Big drop

Sheep Processor Trading Conditions Model
After a short-lived improvement in trading margins for Australian sheep processors during March and April, conditions deteriorated sharply in May 2025, with the Sheep Processor Trading Conditions (SPTC) Index slumping to just 15%. This decline represents one of the steepest month-on-month falls recorded in the past 18 months and signals renewed pressure on processor profitability heading into winter.
The updated SPTC chart now paints a more volatile picture than previously reported, following the inclusion of fresh co-product and rendered product pricing data that was delayed earlier in the year. While March had been reported in analysis released previously at a modest 33%, the revised inputs, lifted the final March index to a much stronger 59%. Similarly, April’s score was upgraded from 24% to 46%, underpinned by continued strength in co-product values. However, these positive revisions now serve only to emphasise the severity of the subsequent drop recorded in May.
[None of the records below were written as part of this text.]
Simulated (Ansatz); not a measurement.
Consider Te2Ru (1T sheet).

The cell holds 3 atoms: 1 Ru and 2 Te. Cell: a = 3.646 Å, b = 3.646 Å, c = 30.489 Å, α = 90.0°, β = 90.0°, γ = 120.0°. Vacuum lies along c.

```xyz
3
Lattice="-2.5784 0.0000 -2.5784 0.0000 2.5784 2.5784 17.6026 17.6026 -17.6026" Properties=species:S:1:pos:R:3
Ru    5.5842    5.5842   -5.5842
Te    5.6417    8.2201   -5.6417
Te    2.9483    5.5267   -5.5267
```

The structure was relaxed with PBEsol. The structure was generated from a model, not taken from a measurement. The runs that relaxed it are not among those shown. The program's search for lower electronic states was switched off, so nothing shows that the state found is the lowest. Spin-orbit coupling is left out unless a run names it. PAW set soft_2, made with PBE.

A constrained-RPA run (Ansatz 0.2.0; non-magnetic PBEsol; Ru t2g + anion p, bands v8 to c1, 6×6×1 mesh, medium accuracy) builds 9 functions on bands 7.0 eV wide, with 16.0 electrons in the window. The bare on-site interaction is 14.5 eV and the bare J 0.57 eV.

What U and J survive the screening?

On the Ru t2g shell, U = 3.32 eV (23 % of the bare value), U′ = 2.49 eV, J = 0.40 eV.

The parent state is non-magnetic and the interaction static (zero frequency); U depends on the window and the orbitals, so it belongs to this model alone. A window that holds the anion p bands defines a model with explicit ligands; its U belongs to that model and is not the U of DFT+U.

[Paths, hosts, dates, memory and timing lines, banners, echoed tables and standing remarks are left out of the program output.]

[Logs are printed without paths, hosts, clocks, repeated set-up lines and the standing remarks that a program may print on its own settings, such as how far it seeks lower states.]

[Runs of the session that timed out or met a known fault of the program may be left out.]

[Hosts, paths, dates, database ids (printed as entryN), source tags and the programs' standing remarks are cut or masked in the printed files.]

The early autumn bounce in processor conditions was largely driven by strong demand and pricing for co-products, especially tallow, which had been overlooked in earlier estimates due to data delays. Tallow prices surged by around 40% from February to March, with sustained pricing through April, offering a much-needed buffer to processors who were already contending with tightening livestock supplies and uneven export demand.
Co-product income plays a critical role in sheep processor profitability. When prices for tallow, meat and bone meal, and skins rise, they can help offset elevated procurement costs for lamb and mutton. In March and April, this secondary income stream worked in favour of processors, improving overall conditions despite subdued movements in export prices and retail demand.
That brief period of margin relief came to an abrupt end in May. Procurement costs for both lamb and mutton surged over the month, forcing processors to pay significantly more to secure supply. Average lamb prices jumped 7.6%, while mutton prices climbed by nearly 12%. These increases outpaced any gains in co-product returns or export values.
Export demand remained lukewarm in May, with the value of Australian sheepmeat exports rising by just 1.2% overall. Some key markets performed worse than average, notably the United States and Malaysia, where prices slipped 1.4% and 0.6% respectively. These declines weighed on processor revenue at a time when their input costs were moving sharply higher.
Further compounding the problem was a downturn in rendered product prices during May. While co-product prices such as sheep offals posted modest gains of nearly 10%, rendered product values slumped by around 15%. The result was a significant net decline in overall by-product revenue, just as livestock procurement costs were peaking.
With the balance of revenue and costs tipping heavily in the wrong direction, the May SPTC Index plunged to 15%, dragging processor conditions back into what EP3 classifies as “Poor” territory. This sits just a few points above the lowest scores recorded during the tail end of 2024.
The May figures mark a worrying shift in the outlook for sheep processors. With livestock prices on the rise and limited ability to pass costs downstream, either to domestic retail markets or export buyers, processors find themselves caught once again in a classic cost-price squeeze. Further increases in procurement prices, particularly for mutton, could worsen the situation.
In the face of these renewed pressures, sheep processors will need to focus sharply on operational efficiency, supply chain alignment, and product diversification. Some may look to add value to target supply toward higher value markets. However, there remains concerns across the processing sector that the supply of heavy and trade lambs into August will remain problematic and while we have seen lamb prices top out recently margins will remain under strain, particularly if we see a further price peak for livestock before the spring flush appears.
The revised SPTC chart underscores the precariousness of current conditions. From a high near 60% in March to just 15% in May, the fall is both sharp and sobering, and it’s a reminder that processor fortunes remain highly exposed to the fine balance of livestock input costs and co-product support. Unless market dynamics shift again in favour of processors, winter 2025 could be a long, tough stretch for an industry that had only just begun to find its footing again.